Bromley-by-Bow is one of the most deprived areas in the country in the UK, with multiple social problems. At the same time, there are great reserves of energy and ability in the local community. The Bromley by Bow Centre is a community organisation which runs a variety of projects in an integrated way -linking health with education and enterprise, for example, or environment with training and family support - to serve as a focus for that energy and ability and so to help regenerate the area.
What the Centre does
Professional artists based in dedicated workshops at the Centre are at the core of most of the Centre's activities.
Every week, several hundred members of the local Bengali bengali community take part in educational and cultural activities, encouraging a vibrant mixed environment at the Centre.
The Pie in the Sky Cafe is a self-financing business run from the Centre employing six people. Popular with local people, it also provides high-quality external catering.
Whilst it continues to be a separate organisation from the Centre, the Church is a core sanctuary around which the bustle of the Centre's activities revolve.
Every weekday mixed groups of elderly and people with disabilities come to the Centre to participate in a 90-place programme of arts and health-related activity led by local volunteers, supported by trained professionals.
At any one time over 150 local people are using the Centre's activities and resources to improve their skills and their chances of employment and self-employment.
The new Health Centre has been completed. It is pioneering a new approach to healthcare, integrating GPs and other health professionals with community projects.
This separate charity occupies imaginatively designed premises shared with Bromley-by-Bow Church. It is open all day, with 25 places for children from a variety of backgrounds, and runs a variety of projects for parents.
Local people, supported by horticulture professionals are restoring park the neighbouring park, previously semi-derelict, as a beautiful public space.
Arts, sports and outdoor activities give to local young people a positive alternative to the street culture of drugs and crime.
Photo of Public Art Lunch, attended by 100 people.
HNC Public Art at The Centre
interview with Jill Malcom, training manager.
The HNC Public Art has at present 40 students at the Bromley by Bow centre. The HNC Public Art is only a small part of a much bigger jigsaw at The Centre. The following interview with Jill Malclom will give you an idea of how Barnet College and The Centre are combining Public Art, Health, Higher Education with community. All Students produce and manage three Public Art projects, attend a range of craft and skills workshops including computers. If they wish they can attend classes for learning English.
Q. What is the difference between the style of learning of the student on the HNC Public Art compared with a more traditional form of learning?

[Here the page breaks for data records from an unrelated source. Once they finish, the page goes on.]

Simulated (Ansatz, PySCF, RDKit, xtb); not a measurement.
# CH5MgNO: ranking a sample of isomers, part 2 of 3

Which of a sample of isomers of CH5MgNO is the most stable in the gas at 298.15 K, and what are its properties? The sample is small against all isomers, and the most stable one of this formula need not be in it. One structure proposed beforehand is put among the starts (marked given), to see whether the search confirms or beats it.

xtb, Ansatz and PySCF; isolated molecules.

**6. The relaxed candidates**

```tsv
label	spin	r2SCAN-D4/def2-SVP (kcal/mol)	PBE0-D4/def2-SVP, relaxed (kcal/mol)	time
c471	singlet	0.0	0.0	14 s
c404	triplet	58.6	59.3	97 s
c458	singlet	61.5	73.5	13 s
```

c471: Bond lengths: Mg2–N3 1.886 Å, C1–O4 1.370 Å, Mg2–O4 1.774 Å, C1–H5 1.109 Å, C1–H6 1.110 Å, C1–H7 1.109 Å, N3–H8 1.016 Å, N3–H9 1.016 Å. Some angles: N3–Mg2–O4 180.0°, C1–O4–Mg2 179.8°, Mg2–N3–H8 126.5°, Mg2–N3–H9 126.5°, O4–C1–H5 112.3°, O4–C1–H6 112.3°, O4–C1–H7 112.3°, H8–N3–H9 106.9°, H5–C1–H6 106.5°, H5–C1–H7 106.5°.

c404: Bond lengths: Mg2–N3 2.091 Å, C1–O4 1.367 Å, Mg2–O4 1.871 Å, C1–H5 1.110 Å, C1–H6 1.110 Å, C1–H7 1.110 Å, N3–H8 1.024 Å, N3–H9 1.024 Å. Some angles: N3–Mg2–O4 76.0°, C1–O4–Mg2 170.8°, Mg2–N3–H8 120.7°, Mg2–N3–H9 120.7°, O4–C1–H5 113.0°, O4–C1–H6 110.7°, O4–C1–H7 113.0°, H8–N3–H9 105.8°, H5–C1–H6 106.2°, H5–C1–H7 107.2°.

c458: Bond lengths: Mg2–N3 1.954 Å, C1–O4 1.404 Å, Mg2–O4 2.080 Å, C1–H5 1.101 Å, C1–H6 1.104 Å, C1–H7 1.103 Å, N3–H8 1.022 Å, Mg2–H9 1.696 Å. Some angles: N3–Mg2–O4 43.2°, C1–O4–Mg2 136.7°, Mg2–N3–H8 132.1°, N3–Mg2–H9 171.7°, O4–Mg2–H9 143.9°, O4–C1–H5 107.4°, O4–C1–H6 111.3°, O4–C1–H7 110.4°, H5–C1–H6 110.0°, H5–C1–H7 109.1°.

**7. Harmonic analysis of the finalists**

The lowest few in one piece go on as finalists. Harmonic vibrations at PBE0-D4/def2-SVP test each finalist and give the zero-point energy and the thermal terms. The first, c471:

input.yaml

A. 'The Learning needs to start from where the student is rather than imposing a structure upon them. Many have a poor history of using formal or academic structures so the learning needs to be more organic'
Q. What is the difference between the role of the lecturer compared to a more College/studio based programme?
A. 'The lecturer needs to get involved with each student to find out what their skills, likes, aptitudes are and also what they find challenging and then structure a course around them rather than the student having to adapt to fit the course.'
Q. What is the value of visiting a student in their home?
A. 'The learning process for a student needs to incorporate their whole life rather than just one small part of it. It is very useful to find out what constraints are placed upon a student by their home environment such as childcare, dependant's care/ lack of space to work. It also promotes a closer relationship with the lecturer.'
Q. Can we define our style of teaching delivery of the programme?
A. 'Creative, flexible, organic, personalised.'
Q. What is the final outcome for the student on the programme?
A. 'To feel that the process has been valuable and worthwhile. To feel they have developed their creative and managerial skills and they have been accredited. To feel they can gain employed, be self-employment or continue their higher education.'
Q. Do you have any suggestions for future developments?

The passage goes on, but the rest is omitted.